Identification of the most recent fortified structures and recognition of surviving historical evidence

The Civitella town walls had three main gates: Porta Piazza, Porta S. Antonio and Porta delle Vene. Another gate called Porta delle Vigne was opened afterwards. The only surviving gate is Porta Piazza, today’s Porta Napoli, which has always been the main gate into Civitella. Few remains are now visible of the former Porta S. Antonio, Porta delle Vene and Porta delle Vigne gates.
The buttressed earthwork supporting the present Piazza F. Pepe was also an integral part of the ancient town wall, which endured and threw back the siege of 1557. In the 1900s all the buttresses were fitted with archivolts. At the point where the buttress of from Porta delle Vigne joined the earthworks of the square, a barbican with a small part of the surviving curtain wall can still be seen.
Between the Porta delle Vene and Porta delle Vigne gates, there were three towers with a circular base. The best preserved tower, located along a stretch of the curtain wall, is in the immediate vicinity of the place where the Porta delle Vigne gate stood. The only partly visible tower close to what was the Porta delle Vene gate, has undergone recent restoration work which has partly hidden the structure, not only at its base, but particularly round its outline.
A section of masonry built during the 1960s can be seen between the Porta delle Vigne and Porta S. Antonio gates, made of light-coloured travertine ashlars set with cement mortar, to replace a part of the Aragonese walls which had collapsed. In relation to the existing town wall, this integration was laid at the same level on the northern side, whereas it is at a level about ten centimetres higher on the southern side.

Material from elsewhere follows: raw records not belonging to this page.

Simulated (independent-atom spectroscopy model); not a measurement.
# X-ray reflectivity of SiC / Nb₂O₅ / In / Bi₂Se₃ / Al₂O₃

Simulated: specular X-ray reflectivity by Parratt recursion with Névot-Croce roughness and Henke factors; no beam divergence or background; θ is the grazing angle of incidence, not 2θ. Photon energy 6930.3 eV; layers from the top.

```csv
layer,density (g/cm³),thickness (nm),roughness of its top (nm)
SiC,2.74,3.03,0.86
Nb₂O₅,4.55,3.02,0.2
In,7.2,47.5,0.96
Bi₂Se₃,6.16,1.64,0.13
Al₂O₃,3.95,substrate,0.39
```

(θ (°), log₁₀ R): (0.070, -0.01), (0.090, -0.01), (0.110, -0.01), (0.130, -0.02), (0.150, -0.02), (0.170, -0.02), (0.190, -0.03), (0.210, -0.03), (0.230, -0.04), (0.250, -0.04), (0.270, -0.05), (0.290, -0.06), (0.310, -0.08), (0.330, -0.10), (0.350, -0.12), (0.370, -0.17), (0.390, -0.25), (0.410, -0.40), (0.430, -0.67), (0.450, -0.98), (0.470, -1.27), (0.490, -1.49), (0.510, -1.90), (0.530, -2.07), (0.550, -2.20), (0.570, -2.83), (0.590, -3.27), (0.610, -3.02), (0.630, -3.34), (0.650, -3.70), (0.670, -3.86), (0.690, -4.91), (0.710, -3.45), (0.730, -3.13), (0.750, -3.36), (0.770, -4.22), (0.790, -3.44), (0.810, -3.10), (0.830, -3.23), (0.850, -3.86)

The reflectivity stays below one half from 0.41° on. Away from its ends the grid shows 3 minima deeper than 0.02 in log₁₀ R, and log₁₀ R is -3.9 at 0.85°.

With regard to the fortress structures, there have been numerous restoration interventions, all carried out in the past century. The north-east side, in particular, is characterized by a definite prevalence of light-coloured travertine, laid with cement mortar, in some cases placed at a level slightly below the one of the masonry attributed to the Habsburg period, which was made of local yellow travertine ashlars laid mainly using clay mortar.
In quite recent times, the church of S. Giacomo and the soldiers’ quarters have also been involved in restoration and reconstruction works, carried out following imitative criteria, which are, in some cases, rather arbitrary. On the other hand, many of the surfaces still make an analysis possible of the original fortress structures, of the plaster facing (strips of mortar with traces of plaster with lime as the binder and fine sand as the aggregate) characterizing the internal rooms, and still showing the signs of the sieges endured.
During the restoration of the fortress, carried out between 1972 and 1984, the bastion of S. Andrea was rebuilt – among other things, in the wrong place - over the remains of a curtain wall of the Aragonese castle and not to the side of the bastion, which can be seen under thick infesting vegetation.